Cold Souls | REVIEW

Last Updated: April 27, 2012By Tags: , ,

 

After watching Sophie Barthes’ Cold Souls tonight I felt like escaping into the epicurian pleasures of brie, crackers and fig chutney–high-blood pressure be damned. I needed get my mind off things, warm the soul, so to speak, because Sophie Barthes’s “Cold Souls” is a downer of a movie, and one without any particular rewards.

Movies need to take us aback a little. One, it stars Paul Giamatti as himself. Can we agree that watching Paul playing Paul on the big screen is probably not the biggest thrill? Giamatti is a superior actor but as himself he’s not exactly the life of the party; and that leads to the next problem with “Cold souls”: a lack of vitality, but one that is, somehow, aware that it is lacking. There’s a weight bearing down on this film, and therefore us (thus my traipsing inside my local market late one Tuesday night).

Giamatti is playing in Chekov’s “Vanya” and he complains that he needs better focus. He finds a doctor (David Strathairn) who runs a soul storage company. Does this sound just too easy? The more time goes by, the more “Cold souls” started to reveal itself as sophomoric daydreaming that could only be conjured from film school. It fails to engage because it does not convey one very important thing about moviemaking: the need for a little pixie dust, that magical je-ne-sais-quoi that will make a fantastical story look far-fetched and impossible enough to be entertaining.

Maybe the problem is just Giamatti. There’s something in him that us New Yorkers don’t want to see because it’s that part of us we’re trying to ignore most of the time, a walking existential-crisis-waiting-to-happen. It’s fitting that the movie is about losing your soul, and Barthes makes plenty use of the many humorous implications of this, but everything feels like a cliche. For example, Giamatti’s soul is as big as a chickpea, as it turns out. In fact, it is a chickpea. I would’ve been better convinced if the jar if peered into merely held air. A chickpea–it’s predictable to the point of being a cliche.

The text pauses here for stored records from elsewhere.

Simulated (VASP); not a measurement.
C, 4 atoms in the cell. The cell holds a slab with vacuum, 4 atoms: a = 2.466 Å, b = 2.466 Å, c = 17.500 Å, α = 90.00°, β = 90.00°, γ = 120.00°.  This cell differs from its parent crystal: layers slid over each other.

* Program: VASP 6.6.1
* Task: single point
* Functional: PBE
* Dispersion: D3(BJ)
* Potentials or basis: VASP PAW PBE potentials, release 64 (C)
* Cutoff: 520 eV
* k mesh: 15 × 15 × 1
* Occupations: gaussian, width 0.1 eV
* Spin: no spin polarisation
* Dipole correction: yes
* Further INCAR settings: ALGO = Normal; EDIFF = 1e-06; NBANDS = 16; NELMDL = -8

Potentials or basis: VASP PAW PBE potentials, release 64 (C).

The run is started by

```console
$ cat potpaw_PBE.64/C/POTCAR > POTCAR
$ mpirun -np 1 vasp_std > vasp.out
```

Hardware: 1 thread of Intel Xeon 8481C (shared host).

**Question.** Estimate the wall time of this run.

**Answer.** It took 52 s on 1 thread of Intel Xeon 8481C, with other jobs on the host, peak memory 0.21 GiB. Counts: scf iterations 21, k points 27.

In the short film which she directed a couple of years ago, Barthes uses the same type of conceit and attempts to package happiness for sale. That elusive concept is found enclosed in a mysterious box, at a Russian-owned gift-shop in Brooklyn. Being from France, I understand Barthe’s strange predilection for conceptualizing impossible concepts like happiness and the soul. Because it is so very French. But it does not translate well on the big screen. In fact, Barthes gets confused in “Cold souls” and blurs the line between soul and memory—it’s a cop out. Even the less intelligently gifted will understand the difference between soul and memory. When Giamatti ends up with someone else’s soul, he suddenly starts having daydreams of that person’s difficult childhood.

This is the moment in “Cold Souls” when I knew that Sophie Barthes had ‘rate son coup’ as the French say. She missed her mark. At least, in “Happiness” there was that happy, if awkward moment when the factory worker notices her supervisor’s red high-heels and buys the very same pair. There was the little mystery, the pixie dust that made it all more fun, more.. better. There are no red high-heels in Cold Souls. Only Paul Giamatti walking in and out of rooms and unloading his neuroses onto unsuspecting bystanders (his wife, the physician, etc.) I wanted to think that in theory the concept behind Cold Souls was a good one, but I wouldn’t even dare. There is a reason why few directors have attempted this, and that’s because such existentialist overtures look far better on paper. Write a poem about it! It will give the world more pleasure.

When Wim Wenders wanted to peer into the human soul, he used angels that were imperfect. You could hear people’s thoughts riding the subway home. Then one of the angels wanted to become human. The soul was a tangible thing then, it was brilliant. Unlike with films made in France, in America people are not defined by their neuroses—they prevail over them. And when the opposite happens, unless you can stuff a pair of red heels somewhere in there, it becomes too much of a drag.